An idea for how we can allow browsers to be part of the network.

An open question is whether there is a viable way for a browser based node, which ideally is running in some form of a browser extension to execute long running background processes that aren't constantly put to sleep. For the context of this issue, we'll assume this is possible

Why browser based clients are hard

The thing blocking browsers from easily joining the network is the lack of access to the UDP transport.

The initial idea for how we might be able to shim browsers in would be to use websockets or webrtc to do communication between browsers with some form of bridging to the outside world, however, this has two unfortunate things that probably make it non viable. 1: websockets and webrtc are both long-lived connections which is at odds with the network designs which are based around UDP datagrams. It's likely that trying to do discv5 over websockets/webrtc incurs significant overhead in continuously establishing and disconnecting these connections. 2: the idea of bridging is fundamentally not easy to make compatible with the way the network functions, since the browser nodes would be somewhat partitioned off from the network and either they could only communicate with nodes that supported the bridge or we'd need some sort of relay system, both of which are complex solutions.

A simple solution

The proposed solution isn't pure peer-to-peer.

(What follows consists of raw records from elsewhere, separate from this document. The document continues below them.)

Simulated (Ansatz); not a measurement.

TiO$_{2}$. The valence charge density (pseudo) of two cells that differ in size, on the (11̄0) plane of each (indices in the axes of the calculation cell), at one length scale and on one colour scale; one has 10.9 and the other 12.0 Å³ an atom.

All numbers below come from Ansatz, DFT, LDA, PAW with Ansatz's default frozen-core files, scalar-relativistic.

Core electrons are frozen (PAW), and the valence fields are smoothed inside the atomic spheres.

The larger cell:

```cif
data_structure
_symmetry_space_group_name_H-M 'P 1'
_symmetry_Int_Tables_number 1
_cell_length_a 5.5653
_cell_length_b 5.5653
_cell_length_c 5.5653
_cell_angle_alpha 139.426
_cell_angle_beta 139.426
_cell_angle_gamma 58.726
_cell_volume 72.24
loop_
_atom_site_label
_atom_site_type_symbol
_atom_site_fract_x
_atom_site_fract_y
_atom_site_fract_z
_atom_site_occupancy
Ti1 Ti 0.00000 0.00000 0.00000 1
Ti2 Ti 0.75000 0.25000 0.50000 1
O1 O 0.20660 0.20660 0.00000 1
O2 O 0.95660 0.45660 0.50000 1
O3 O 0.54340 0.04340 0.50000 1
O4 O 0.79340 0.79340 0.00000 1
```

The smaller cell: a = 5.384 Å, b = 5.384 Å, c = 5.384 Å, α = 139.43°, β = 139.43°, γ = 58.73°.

It should be relatively simple to write a piece of software that does the following:

  1. Run a websocket server and listen for new incoming connections.
  2. When a new incoming connection is established, open up an external facing UDP socket.
  3. Bridge the websocket stream with the UDP socket, relaying packets between the two
+-----------+     +------------------------------+
|  Browser  |     |       Proxy Server Thing     |
+-----------+     +-----------+     +------------+
|           | --> |           | --> |            |
| websocket |     | websocket |     | UDP socket |
| (client)  | <-- | (server)  | <-- |            |
|           |     |           |     |            |
+-----------+     +-----------+-----+------------+

This proxy should be quite lightweight, likely being able to support many browsers from a single server. The proxy should have the same visibility into the data you are sending as your ISP since all of the packed data will be encrypted. Running this service "benevolently" on the scale of supporting millions of browsers connecting to it would likely cost well under $100k USD per year.

pipermerriam commented 3 years ago

The proxy should also be quite easy to run which would allow self-hosted options for those who don't want to trust whoever is operating the service.

pipermerriam commented 3 years ago

Thinking about this in the context of metamask.

If metamask is paying for infura, then the cost of running this proxy service should almost definitely be less than whatever they would need to pay infura for how much traffic they generate. Under this model, a browser based wallet provider like metamask who "wants" to be less centralized could switch over to this model of embedded portal clients and save piles of :moneybag: money :moneybag: while also supporting the network.

pipermerriam commented 3 years ago

here's a simple pseudo-code illustration of the concept

async def listen_websocket():
    websocket_server = ...

    with trio.open_nursery() as nursery:
        async for socket in websocket_server:
            nursery.start_soon(manage_websocket(socket))

async def manage_websocket(websocket):
    async with open_new_udp_socket() as udp_socket:
        with trio.open_nursery() as nursery:
            nursery.start_soon(feed_outbound_datagrams, websocket, udp_socket)
            nursery.start_soon(receive_inbound_datagrams, websocket, udp_socket)

async def feed_outbound_datagrams(websocket, udp_socket):
    while True:
        length_prefix = await websocket.read_exactly(4)
        payload_length = int.from_bytes(length_prefix, 'big')

        payload = await websocket.read_exactly(payload_length)
        datagram, (ip, port) = decode_payload(payload)

        await udp_socket.send_datagram((ip, port), datagram)

async def receive_inbound_datagrams(websocket, udp_socket):
    while True:
        datagram, (ip, port) = await udp_socket.recv()
        payload = encode_payload(datagram, ip, port)
        length = len(payload)
        length_prefix = length.to_bytes(4)
        await websocket.send_all(length_prefix + payload)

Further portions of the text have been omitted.